Mark Carney reaffirmed that the Bank of England is close to its first interest-rate increase in over a decade, as inflation hit 3% and one of his colleagues said the economy is approaching a “tipping point.”
In a series of testimonies to lawmakers, the BoE governor and the two newest members of the rate-setting Monetary Policy Committee signalled that the erosion of economic slack is dominating their thinking as they prepare for a November 2 decision. The appearances coincided with reports showing consumer prices rising at the fastest pace since April 2012.
“Having used up more spare capacity, having seen some evidence of building domestic pressures, the judgment of the majority of the committee is some raise in interest rates over the coming months may be appropriate,” BoE governor Mark Carney said.
The central bank is widely forecast to raise the benchmark rate at its November meeting, though Carney — in line with earlier comments — declined to be that specific. The pound fell for a second day against the dollar, trading down 0.5% at $1.3188 at 1:24pm London time.
The BoE chief admitted that while consumer-price growth is close to peaking, it is more likely than not to accelerate again this month. That would put it more than a full percentage point above the central bank’s 2% target, meaning Carney will have to write a public letter of explanation to the Treasury.
A chief concern is that the economic slack that can dampen price pressures may soon be eroded. Unemployment is at a 42-year low and uncertainty caused by Brexit — which Carney repeatedly referred to — threatens to constrain output. Monetary Policy Committee member Silvana Tenreyro said in her testimony that the BoE may soon need to act.

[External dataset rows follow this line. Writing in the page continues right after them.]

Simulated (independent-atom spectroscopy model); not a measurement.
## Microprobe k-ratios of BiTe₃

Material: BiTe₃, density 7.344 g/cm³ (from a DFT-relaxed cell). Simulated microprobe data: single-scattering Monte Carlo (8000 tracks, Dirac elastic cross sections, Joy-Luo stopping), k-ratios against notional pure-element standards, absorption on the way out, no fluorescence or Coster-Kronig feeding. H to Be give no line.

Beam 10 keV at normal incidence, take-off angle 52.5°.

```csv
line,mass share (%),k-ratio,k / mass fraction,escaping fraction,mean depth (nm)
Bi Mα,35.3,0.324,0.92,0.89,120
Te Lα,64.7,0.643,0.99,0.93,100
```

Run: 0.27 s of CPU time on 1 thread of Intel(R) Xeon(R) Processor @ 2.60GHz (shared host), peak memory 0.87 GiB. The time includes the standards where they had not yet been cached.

“My view is that we are approaching a tipping point at which it would be necessary or justified to remove some of that stimulus,” she said. “If the data outturns are consistent with the picture I just described, of an output gap going towards zero, then I’d be minded to vote for a bank rate increase in the coming months.”
Even so, the hearing at the Treasury Committee — which was the first opportunity to hear the views of the Tenreyro and newest MPC member Dave Ramsden — underlined that differences remain in the group’s thinking.
“I still think there is some slack in the economy,” Ramsden said, noting that he wasn’t part of the majority of policy makers at the September meeting that saw a likely need for higher interest rates soon. “I’m going to approach each MPC meeting as it comes.”
Carney’s testimony was his first since February, in which time the UK’s negotiations to leave the European Union have made little traction. The governor’s interactions on the topic with the Treasury Committee were less tempestuous than his exchanges in recent years. Vocal pro-Brexit lawmakers Jacob Rees-Mogg and Steve Baker — who criticised his comments and policy around the time of the referendum — have left the panel, which is now chaired by ‘Remain’ supporter Nicky Morgan.
The BoE head said the two-year Brexit transition agreement advocated by the British government would be long enough to provide continuity for banks and investment firms as long as it ensures no break in cross-border services.
That would be “sufficient time, particularly if we get what I would call, if I’m allowed to use an adjective, a reasonable agreement on the end state,” he said.